Wednesday, January 8, 2014

'Great State Autism'




Cruising along the “Jing Cheng Gao Su”, the highway that connects the capital with the Emperor Kangxi’s (1654 – 1722) summer retreat up in Chengde.  That trip, not unlike Voltaire and Emilie’s ride I mentioned yesterday must have taken the entourage a few days to navigate when they moved court up to the north.  (I notice that Kangxi and Voltaire, (1694- 1778) shared 28 years on earth.)  On the Jing Cheng Expressway, one can get up to Chengde now in a few hours.  Heading the other way, into Beijing, I’m lucky this morning.  There’s no traffic. 



We visited Chengde once a few years back and there are some lovely extant palaces there.  Kangxi and his successors like Qianlong, whom I’ve brined-about before, would welcome the neighboring leaders from Tibet and Mongolia and other vassal states and host them in mock accommodations of their home palaces.  One vivid memory is of a rectangular pillar sat atop a turtle, which is a popular motif.  The pillar had a message carved in four languages, Tibetan, Mongolian, Manchu and Chinese. Part of the message was that the Chinese and its empire should serve the other three ethnicities. 

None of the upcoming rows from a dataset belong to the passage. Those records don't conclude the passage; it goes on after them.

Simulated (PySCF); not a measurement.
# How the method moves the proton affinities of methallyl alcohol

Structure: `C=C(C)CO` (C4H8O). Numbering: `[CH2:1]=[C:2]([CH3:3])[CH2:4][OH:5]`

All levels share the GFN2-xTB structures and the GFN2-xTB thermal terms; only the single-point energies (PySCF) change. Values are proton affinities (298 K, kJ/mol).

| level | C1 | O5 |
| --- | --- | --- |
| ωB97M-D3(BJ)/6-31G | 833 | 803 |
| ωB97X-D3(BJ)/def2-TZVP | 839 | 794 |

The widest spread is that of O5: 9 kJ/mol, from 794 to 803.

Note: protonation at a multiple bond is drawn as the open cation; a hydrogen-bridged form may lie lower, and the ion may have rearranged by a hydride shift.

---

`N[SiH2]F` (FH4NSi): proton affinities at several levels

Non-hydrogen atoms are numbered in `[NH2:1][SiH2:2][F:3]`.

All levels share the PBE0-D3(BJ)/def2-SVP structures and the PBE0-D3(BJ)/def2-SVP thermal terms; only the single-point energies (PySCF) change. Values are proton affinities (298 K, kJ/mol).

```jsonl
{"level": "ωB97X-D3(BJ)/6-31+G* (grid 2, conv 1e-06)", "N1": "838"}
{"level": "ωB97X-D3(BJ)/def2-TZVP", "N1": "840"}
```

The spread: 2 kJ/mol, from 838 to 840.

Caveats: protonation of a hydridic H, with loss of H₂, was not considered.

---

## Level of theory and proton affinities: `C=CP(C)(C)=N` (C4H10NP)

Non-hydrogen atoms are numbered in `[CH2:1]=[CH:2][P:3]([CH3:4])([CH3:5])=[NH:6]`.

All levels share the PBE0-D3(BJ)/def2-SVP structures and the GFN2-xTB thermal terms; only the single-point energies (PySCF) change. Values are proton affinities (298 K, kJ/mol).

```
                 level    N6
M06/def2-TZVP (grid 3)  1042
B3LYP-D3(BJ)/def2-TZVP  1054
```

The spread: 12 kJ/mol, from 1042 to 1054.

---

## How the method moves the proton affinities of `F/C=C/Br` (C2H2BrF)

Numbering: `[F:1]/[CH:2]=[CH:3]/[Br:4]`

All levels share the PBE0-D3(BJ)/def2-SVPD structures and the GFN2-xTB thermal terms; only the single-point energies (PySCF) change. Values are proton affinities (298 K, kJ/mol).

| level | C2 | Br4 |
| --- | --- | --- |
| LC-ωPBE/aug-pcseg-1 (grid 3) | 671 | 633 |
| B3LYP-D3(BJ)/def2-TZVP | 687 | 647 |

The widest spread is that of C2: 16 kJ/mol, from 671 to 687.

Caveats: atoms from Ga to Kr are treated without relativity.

At first glance this remarkable sentiment isn’t something one would expect from imperial China.  But the Qing were a Manchu people.  Not ethnically Han.  And even though they strove to emulate Han Chinese sophistication, they retained their Manchu distinction.  Traveling out of dry, hot Beijing for something more like the grasslands of their ancestors was part of the purpose a place like Chengde.  Furthermore this notion of “serving” reinforces the unquestionable centrality, even if supplicant centrality, of Han China.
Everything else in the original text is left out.